Conditions on the ground do not indicate the established rationale for the formation of a national government.

By Senator (R) Javed Jabbar | January 2024


As the terms “national government” and “coalition government” seem like step-siblings, it is necessary to distinguish them at the outset.

A coalition government is one in which different political parties, with their own respective philosophies, ideologies, manifestos intact nevertheless agree to form a government together. The reason for doing so is primarily because, in broad, general terms, the different parties share certain important basic notions. Almost always, one of these commonalities is to prevent the parties not participating in the coalition to be kept out of power. Thus, a coalition could be as much exclusionary as it is inclusionary.

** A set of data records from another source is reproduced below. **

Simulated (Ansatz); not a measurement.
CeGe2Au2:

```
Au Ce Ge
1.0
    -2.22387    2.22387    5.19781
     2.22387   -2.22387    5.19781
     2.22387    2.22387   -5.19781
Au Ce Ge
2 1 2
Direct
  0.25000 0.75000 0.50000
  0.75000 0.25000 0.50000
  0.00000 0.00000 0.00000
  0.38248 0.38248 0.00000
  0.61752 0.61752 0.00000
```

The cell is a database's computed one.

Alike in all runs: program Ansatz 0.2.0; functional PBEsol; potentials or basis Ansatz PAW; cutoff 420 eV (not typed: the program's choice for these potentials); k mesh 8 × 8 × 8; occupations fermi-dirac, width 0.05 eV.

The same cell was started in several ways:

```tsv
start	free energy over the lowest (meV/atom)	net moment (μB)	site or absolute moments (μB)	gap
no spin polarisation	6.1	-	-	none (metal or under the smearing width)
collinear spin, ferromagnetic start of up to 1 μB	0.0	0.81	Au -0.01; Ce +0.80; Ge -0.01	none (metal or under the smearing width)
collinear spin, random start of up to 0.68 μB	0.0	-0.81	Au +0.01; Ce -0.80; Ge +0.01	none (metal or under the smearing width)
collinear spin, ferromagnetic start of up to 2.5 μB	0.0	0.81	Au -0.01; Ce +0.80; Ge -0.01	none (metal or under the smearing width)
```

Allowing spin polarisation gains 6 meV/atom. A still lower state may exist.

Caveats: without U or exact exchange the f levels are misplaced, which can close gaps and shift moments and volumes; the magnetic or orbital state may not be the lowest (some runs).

In sharp contrast, a national government is one in which virtually all principal parties, including one or more that would be the chief “opposition” parties, to say, a coalition government, agree to share power and cease, at least for a particular period, to “oppose” the government of other major parties. In short, all come together. Because of a grave emergency in which either external or internal threats endanger the survival of the state, or pose an existential threat to economic security and continuity of the state, while retaining their respective, strongly diverging philosophies and ideologies. Thus, during the tenure of a national government, it is agreed that, in legislatures, no party with any consequential representation, will vote against the government on any matter.

Given the fact that, as of writing this brief reflection, just a few weeks ahead is the date of 8th February 2024 when general elections are due to be held, there are numerous variable factors that prevent any certainty or credible prediction of the outcome of voting. For instance: Whether the PTI will be fairly permitted to nominate candidates, whether they, in turn, will be permitted to campaign without impediments, seen and unseen, whether, on polling day itself, conditions at polling stations will be peaceful and orderly, specially where PTI candidates appear to be dominant; whether the vote-counting process will be transparent and whether the announcement of the tallied votes will be timely and acceptable to all, winners and losers; whether the onslaught of cases filed against the PTI leaders will be intensified in the weeks leading to 8th February; whether the state’s civil and military instruments, overt and covert, will be impartial; whether the Judiciary and the Election Commission of Pakistan (ECP) will promptly intervene to ensure fairness; whether the results will be ideal for a coalition government and if so, whether a coalition will be an adequate remedy to end uncertainty and restore stability --- without recourse to the extreme solution of a search for a national government ? And so on. With so many unknowns, is it premature at this stage to consider the prospect of a national government?

This writer’s response is: regardless of how the imponderable options as listed above work out pre and post-8th February, the concept of a national government --- when there is no immediate threat of war with another state, or a total, pulverizing collapse of most organs of the state – is antithetical to the system of multi-party parliamentary democracy. Because this form of electoral governance is rooted in, and shaped by the principle of adversarial conflict: those in power must be opposed by those not in power, irrespective of how good or bad are the policies and acts of the holders of power. Partisanship is the poison of democracy. It divides and alienates citizens of the same, single state ostensibly on the basis of ideology but more intensely, purely on the basis of loyalty to party --- and to party leader! --- Notwithstanding shared citizenship of a country whose larger interests will be damaged due to partisanship’s capacity to prevent cooperation for the greater good of all.